Act quickly to beat new buy-to-let tax

A Buckinghamshire lawyer has warned anyone thinking of investing in a buy-to-let property, to act quickly in the New Year if they want to beat the new buy-to-let tax which comes into force from 1 April 2016.

In his recent Autumn statement, Chancellor George Osborne announced that stamp duty on buy-to-let and second homes would be subject to an additional 3 per cent - meaning someone investing in a £250,000 apartment will be forced to pay an extra £6,300 to the tax man.

Mike Wragg, property expert at Gerrards Cross-based law firm B P Collins LLP, says he expects a flurry of activity as soon as the festive period is over.

“If, over Christmas, you’re talking about investing in another property; either as a nest egg for the future, to earn rental income, or you simply want a holiday home; then our advice is to move quickly in order to save yourself a considerable amount of money,” says Mike.

“We’re already talking to clients who are concerned about how this will impact them and what a lot of people don’t realise is that the deadline applies to completion, rather than exchange, meaning it’s even more important not to delay.”

He has a number of concerns about how the new tax will impact on the market and says both the older generation and private landlords are most likely to feel the strain.

“The older generation could be hit, especially if they are buying a new property in order to downsize or move closer to family, but have been unable to sell their existing home before purchasing the new one,” he said.

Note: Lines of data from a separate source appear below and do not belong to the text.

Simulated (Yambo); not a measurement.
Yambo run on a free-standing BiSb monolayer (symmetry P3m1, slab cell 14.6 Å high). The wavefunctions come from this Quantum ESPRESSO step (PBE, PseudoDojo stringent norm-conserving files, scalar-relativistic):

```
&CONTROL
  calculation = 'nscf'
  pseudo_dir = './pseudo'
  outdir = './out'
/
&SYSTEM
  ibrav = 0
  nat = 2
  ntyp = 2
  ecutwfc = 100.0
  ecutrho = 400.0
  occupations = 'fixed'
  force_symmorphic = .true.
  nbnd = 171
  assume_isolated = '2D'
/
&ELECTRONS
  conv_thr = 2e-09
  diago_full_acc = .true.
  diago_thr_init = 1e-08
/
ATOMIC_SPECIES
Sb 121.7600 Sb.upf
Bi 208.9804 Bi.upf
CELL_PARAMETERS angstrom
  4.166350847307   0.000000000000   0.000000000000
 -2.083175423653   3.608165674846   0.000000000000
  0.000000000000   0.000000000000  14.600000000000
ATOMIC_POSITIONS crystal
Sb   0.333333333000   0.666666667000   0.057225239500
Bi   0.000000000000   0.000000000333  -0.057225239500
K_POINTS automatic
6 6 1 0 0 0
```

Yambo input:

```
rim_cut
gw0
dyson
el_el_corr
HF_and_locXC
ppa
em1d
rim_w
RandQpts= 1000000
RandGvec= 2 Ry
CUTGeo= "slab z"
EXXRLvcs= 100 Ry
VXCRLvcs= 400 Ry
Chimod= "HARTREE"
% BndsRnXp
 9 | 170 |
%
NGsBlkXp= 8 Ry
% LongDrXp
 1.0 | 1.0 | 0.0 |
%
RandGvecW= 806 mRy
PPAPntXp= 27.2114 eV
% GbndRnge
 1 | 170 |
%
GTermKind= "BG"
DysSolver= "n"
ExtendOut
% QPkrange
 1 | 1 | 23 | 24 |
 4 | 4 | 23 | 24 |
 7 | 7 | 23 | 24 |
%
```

“On the face of what has been announced, the new property will effectively be treated as a second home and, as the full details of the plans have yet to be revealed, it’s not clear how or when they will have the chance to claim that money back once their first property is eventually sold.”

In addition, he believes the tax could put “ordinary people” off investing in property as a way of saving for the future, which in turn may lead to a shortage of rental properties with private landlords.

“The Chancellor says the idea is aimed at encouraging more owner occupiers, but given that the tax doesn’t apply to corporations or those who already have a property portfolio of more than 15 homes for rent, we may well end up seeing rental prices in that sector increase instead,” added Mike.

“It’s becoming harder and harder to become a buy-to-let landlord now, also not helped by the change of rules which has seen the removal of tax relief for landlords on mortgage interest payments.

“And, unlike stamp duty on your principal residence, where you don’t pay tax on the first £125,000 and figures are then calculated on a sliding scale, this new tax will apply to everything except the first £40,000 of the price, making it even more costly.”

Given that Gerrards Cross already has the most expensive postcode in Buckinghamshire, with average house prices of nearly £1 million, Mike says he also expects prices to continue to rise above the national average.

He concluded: “Outside the South East, the property market is more static but what’s happening in this area is that more foreign buyers are investing in London property, so other investors are looking further afield to buy in places such as Buckinghamshire.

“That’s having a knock-on effect for the local population who are finding it more and more difficult to get on the housing ladder.”